Leoncavallo’s lush, darkly romantic opera in a rare showing by London’s Italian specialists
Most forgotten operas vanish for good reasons. Zazà, though, is the wonder that got away. Perhaps the lack of tragedy is to blame for its neglect, or the absence of comedy, or both. Opera audiences like a bit of red meat to chew on; but Leoncavallo, the man who gave us prime-cut Pagliacci, serves up champagne and petits fours in this tale of a music-hall singer who loves the wrong man.
Yet Zazà is desperately, wringingly human, an opera that threatens to go in one direction then folds in on itself. The tale of a passionate woman who discovers just in time that her lover is married with a young daughter, and who finds when she confronts him that he's deep-down unpleasant, has more of Verismo (Italian for 'true') than any standard stab-'n'-sob epic.
Director Marie Lambert treats the opera to a busy, larded production that's at its best when it trusts the material. Before the interval a choc-a-bloc wide stage – spectacularly filled in designs by Alyson Cummins that depict both onstage and backstage theatre worlds – threatens to overwhelm the human drama. Sit too close and you'll get a crick in your neck from trying to work out what's what or who's who. The second half, simpler and with a centre-stage focus, respects the opera's angst and is all the better for it.
The action is queasily meta-theatrical in places. Zazà's dressing room consists of five random flats slung together. There is a door, but it's pot luck whether anyone uses it. People are just as likely to nip in round the sides or through the wardrobe. And by way of a link to the very first Zazà, there is a closing flourish that nods at another role that Rosina Storchio created (and one in which soprano Anne Sophie Duprels has also triumphed), Madama Butterfly. It's a random moment that smacks of indulgence, but it makes a striking image.
'Full Italianate sumptuousness'
Duprels is one of today's great singing actresses who can take us to heaven or drag us to hell – most frequently the latter. She may be an Opera Holland Park regular, but in her case familiarity breeds admiration rather than anything else. The French soprano has a vocal warmth that's especially strong in the upper registers, and she's a charismatic company totem. Her Zazà is first an entitled, Arkadina-style theatre star (albeit in Saint-Étienne rather than among the bright lights), then an impassioned lover, and only finally a dignified woman who takes control of her emotions.
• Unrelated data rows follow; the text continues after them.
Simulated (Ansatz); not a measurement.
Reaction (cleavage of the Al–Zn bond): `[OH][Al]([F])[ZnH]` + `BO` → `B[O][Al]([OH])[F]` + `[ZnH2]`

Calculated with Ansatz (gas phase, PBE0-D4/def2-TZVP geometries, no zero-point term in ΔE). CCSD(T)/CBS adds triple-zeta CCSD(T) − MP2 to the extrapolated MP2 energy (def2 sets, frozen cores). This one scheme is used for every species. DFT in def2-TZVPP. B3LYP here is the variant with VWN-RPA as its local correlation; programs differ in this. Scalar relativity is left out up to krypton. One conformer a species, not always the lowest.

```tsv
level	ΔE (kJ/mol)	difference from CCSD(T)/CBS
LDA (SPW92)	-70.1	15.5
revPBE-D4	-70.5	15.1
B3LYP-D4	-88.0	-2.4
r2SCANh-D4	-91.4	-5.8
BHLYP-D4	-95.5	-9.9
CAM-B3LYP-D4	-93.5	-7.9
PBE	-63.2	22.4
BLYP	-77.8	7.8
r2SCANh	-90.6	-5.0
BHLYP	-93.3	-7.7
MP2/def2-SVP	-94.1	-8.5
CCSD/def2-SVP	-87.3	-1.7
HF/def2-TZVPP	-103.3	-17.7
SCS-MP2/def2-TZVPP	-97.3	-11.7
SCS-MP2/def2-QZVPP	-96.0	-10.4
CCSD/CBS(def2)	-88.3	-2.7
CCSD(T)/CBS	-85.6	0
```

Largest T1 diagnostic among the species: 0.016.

Tenor Joel Montero made heavy weather of her inamorato, Milio Dufresne, although that was as nothing beside the natural flash storm that accompanied the lovers' farewell on opening night. A well-timed pathetic fallacy chucked it down so hard the singers were scarcely audible.
Richard Burkhard, by contrast, was magnificent as Zazà's sympathetic ex-lover-turned-confidant, her co-star Cascart. His burnished baritone is an unsung national treasure. And a plethora of detailed cameos from the strong supporting ensemble ensured that the opera's chaotic public side had zip and swagger.
Thanks to the City of London Sinfonia, conducted into full Italianate sumptuousness by Peter Robinson, the score's proto-Hollywood flavour came through as persuasively as Leoncavallo's tense tenderness when Zazà encounters Milio's daughter, Totò (a delightful performance by young Aida Ippolito in this spoken role). What a scene that is! If the opera's opening flourish of four rising notes betokens high romance, its instant quietening thereafter suggests a corrective shot of realism. When it comes, the child is its catalyst.
Leoncavallo's gorgeous, passionate opera has all the ingredients for a summertime hit. There are just four more opportunities to make it so.
There are further performances of Zazà at Opera Holland Park on 20, 22, 27 and 29 July.